Numerous buyers have expressed “strong interest” in divisions making aluminates, admixtures, mortars and paints, Chief Executive Officer Frederic Lemoine said at a conference in Paris today. One of the divisions will be sold if an acceptable offer is made, he said.

Wendel, based in Paris, bought Materis for about 2 billion euros ($2.6 billion) in 2006, with lenders led by agent BNP Paribas SA providing about 1.97 billion euros of loans, according to data compiled by Bloomberg. Materis’s 1.84 billion-euro of senior loans are maturing from April 2013 to 2016. Wendel is seeking to push back 2013 and 2014 payments, and some “Anglo-Saxon” creditors are asking for unacceptable terms, Lemoine said.

“We can’t accept their requirement to live off the beast and take all the money generated by Materis,” the Wendel CEO said.

Creditors representing about 75 percent of Materis debt are ready to participate in the debt rescheduling proposed by Wendel, which will add extra cost for Materis, Lemoine said. That level of acceptance isn’t enough to “ensure a safe functioning of Materis in coming quarters,” Bernard Gautier, a Wendel board member, said today.

“We’re trying to raise that percentage. Some creditors have set an acceptance rate of 80 percent and more” to participate, Gautier said.

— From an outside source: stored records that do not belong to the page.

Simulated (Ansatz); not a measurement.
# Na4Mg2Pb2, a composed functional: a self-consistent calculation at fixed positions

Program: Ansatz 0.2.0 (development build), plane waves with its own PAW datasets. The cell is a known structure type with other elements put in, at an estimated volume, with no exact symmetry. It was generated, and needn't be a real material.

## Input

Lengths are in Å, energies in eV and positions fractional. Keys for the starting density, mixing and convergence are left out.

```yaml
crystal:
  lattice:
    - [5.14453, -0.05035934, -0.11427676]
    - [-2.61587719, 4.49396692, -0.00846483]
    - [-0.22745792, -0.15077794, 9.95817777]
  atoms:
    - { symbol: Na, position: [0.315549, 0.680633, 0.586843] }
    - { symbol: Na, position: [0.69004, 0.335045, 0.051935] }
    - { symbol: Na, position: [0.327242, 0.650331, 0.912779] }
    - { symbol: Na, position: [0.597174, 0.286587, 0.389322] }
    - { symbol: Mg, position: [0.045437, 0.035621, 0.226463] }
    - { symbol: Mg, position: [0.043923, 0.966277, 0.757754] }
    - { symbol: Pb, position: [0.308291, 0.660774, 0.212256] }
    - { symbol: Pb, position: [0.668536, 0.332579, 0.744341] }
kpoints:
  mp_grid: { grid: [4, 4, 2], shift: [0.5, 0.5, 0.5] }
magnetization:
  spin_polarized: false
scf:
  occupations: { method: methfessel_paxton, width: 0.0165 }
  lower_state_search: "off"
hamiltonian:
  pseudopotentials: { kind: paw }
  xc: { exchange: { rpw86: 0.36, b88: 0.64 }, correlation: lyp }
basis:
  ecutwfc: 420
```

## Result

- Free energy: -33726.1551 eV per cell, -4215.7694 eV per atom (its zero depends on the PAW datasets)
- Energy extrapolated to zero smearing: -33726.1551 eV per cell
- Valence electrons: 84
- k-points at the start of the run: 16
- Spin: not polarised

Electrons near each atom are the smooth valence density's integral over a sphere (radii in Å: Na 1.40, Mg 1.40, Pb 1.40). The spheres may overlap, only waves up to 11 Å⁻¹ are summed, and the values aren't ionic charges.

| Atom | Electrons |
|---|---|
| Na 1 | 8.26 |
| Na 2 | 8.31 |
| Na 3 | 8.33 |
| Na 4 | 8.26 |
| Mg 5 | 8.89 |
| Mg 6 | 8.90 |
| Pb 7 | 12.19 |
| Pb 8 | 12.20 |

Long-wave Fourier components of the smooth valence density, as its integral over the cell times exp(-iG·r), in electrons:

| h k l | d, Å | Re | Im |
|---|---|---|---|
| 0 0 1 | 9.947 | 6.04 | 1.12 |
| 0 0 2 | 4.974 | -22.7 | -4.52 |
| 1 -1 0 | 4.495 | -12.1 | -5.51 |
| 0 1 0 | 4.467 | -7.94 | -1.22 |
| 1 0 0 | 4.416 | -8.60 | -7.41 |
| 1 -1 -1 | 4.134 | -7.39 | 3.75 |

Materis’s earnings before interest, taxes, depreciation and amortization rose 3.5 percent in 2011 to 259.4 million euros as sales climbed 9.3 percent. Sales rose 4 percent like-for-like in the first two months of 2012, and the paints unit can “strongly” improve its margins, Lemoine said.

There’s no need for Wendel to re-inject money in a growing company, Lemoine said.